Garrison picked for state board
About nine months after being appointed to one statewide committee by Illinois Gov. J.B. Pritzker, Vandalia’s superintendent of schools has been appointed to another.
Pritzker on Friday announced Dr. Jennifer Garrison’s appointment to the Illinois State Board of Higher Education.
Garrison is serving as the only acting K-12 administrator or teacher on the 15-member ISBHE.
Her appointment follows her appointment late last November to Pritzker’s transitional Educational Success Committee, which was set up to advise and guide the Pritzker administration in the area of education.
She was as a leader of the Funding Illinois’ Future Coalition and the Fix the Formula Campaign advocating for a new equitable school funding formula which led to the passage of the Evidence-Based Funding for Student Success Act during her tenure as Superintendent of Sandoval C.U.S.D. #501. She has been a committee member for IASA’s Vision 20/20 since its inception in 2013, working on the Illinois Balanced Accountability Model that was the blueprint for the Every Student Succeeds Act for Illinois.
Garrison, a 1995 graduate of Vandalia Community High School, has served as the Vandalia superintendent of schools since April of last year,
After serving nine years in the Illinois Army National Guard, during which she achieved the rank of sergeant, and continuing her education, Garrison taught in elementary school at Highland from 2000-06, served as principal of Ramsey Grade School from 2006-09 and was the superintendent of the Sandoval School District from 2009 until being hired for the Vandalia post.
Garrison attended her first ISBHE meeting on Tuesday in Springfield, which included looking at the board’s strategic plan.
“It was written in 2007, so it’s time to update that and really dig in and look at the state as a whole,” Garrison said.
Garrison said that she was approached about serving on the ISBHE after her participation in the transition team’s work.
“I was kind of shocked by that invitation,” she said. “I am honored and humbled by it.”
As the K-12 representative, Garrison will be providing input on the board’s “alignment of the Illinois State Board of Education with higher education.”
As such, she will have the opportunity to tout the importance of dual credits, which allow high school students to begin their postsecondary education, thereby giving them a jump on their college career and reducing that cost.
“It’s accessibility and affordability,” Garrison said about dual credits and the presence of the Kaskaskia College Vandalia Campus.
“If you see what Kaskaskia College offers to us, compared to a four-year university tuition and not having a 45-minute commute (to the KC campus), what we’re really doing is leveraging our community.
“It’s part of doing what we can to keep our students in Illinois,” Garrison said.
She sees the appointment as a way to keep the funding issue for rural schools downstate in front of the decision-makers.

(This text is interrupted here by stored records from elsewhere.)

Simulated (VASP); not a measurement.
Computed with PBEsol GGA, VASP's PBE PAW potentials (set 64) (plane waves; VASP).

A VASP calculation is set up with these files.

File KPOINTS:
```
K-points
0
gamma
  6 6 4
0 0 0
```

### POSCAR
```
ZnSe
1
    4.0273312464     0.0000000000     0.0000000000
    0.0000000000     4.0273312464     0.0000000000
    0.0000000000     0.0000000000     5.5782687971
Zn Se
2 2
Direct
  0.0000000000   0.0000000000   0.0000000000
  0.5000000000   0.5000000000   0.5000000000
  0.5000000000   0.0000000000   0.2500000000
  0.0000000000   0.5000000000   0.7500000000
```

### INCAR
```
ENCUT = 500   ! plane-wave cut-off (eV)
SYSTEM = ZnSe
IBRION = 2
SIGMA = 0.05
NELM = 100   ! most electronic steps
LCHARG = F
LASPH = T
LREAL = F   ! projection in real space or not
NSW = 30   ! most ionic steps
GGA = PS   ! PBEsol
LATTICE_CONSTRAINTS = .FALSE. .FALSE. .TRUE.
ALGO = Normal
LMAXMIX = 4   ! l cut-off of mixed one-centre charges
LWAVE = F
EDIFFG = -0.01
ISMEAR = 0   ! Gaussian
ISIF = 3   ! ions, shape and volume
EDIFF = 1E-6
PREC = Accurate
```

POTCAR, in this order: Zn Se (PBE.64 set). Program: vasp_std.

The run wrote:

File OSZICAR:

“The funding reform really elevated our small group, let them know that we aren’t going to take no for an answer, that our districts are suffering and that we were faced with closing our doors,” Garrison said.
“It was really about getting connected with both sides of the aisle and finding common ground to bring them together,” she said. “I see this as a continuation of that work.”
About her decision to accept her latest appointment, Garrison said, “Talking to the school board, it’s just that we really need to be a voice for Central and Southern Illinois, and this was an opportunity for that.
“It was just an opportunity to have a seat at the table that we couldn’t pass up,” she said.
“I think what (President) George Evans is doing as Kaskaskia College, what we’re doing with Vandalia ONE is a highlight and a spotlight that we can highlight at the state level now,” Garrison said.
“It’s all about having that voice and being able to get opportunities for us locally,” she said.
On whether she saw these appointments and her involvement in education statewide as she plotted out her career, Garrison said, “My ultimate goal was to come back home.
“That’s still my full-time job and what I’m going to focus on,” she said.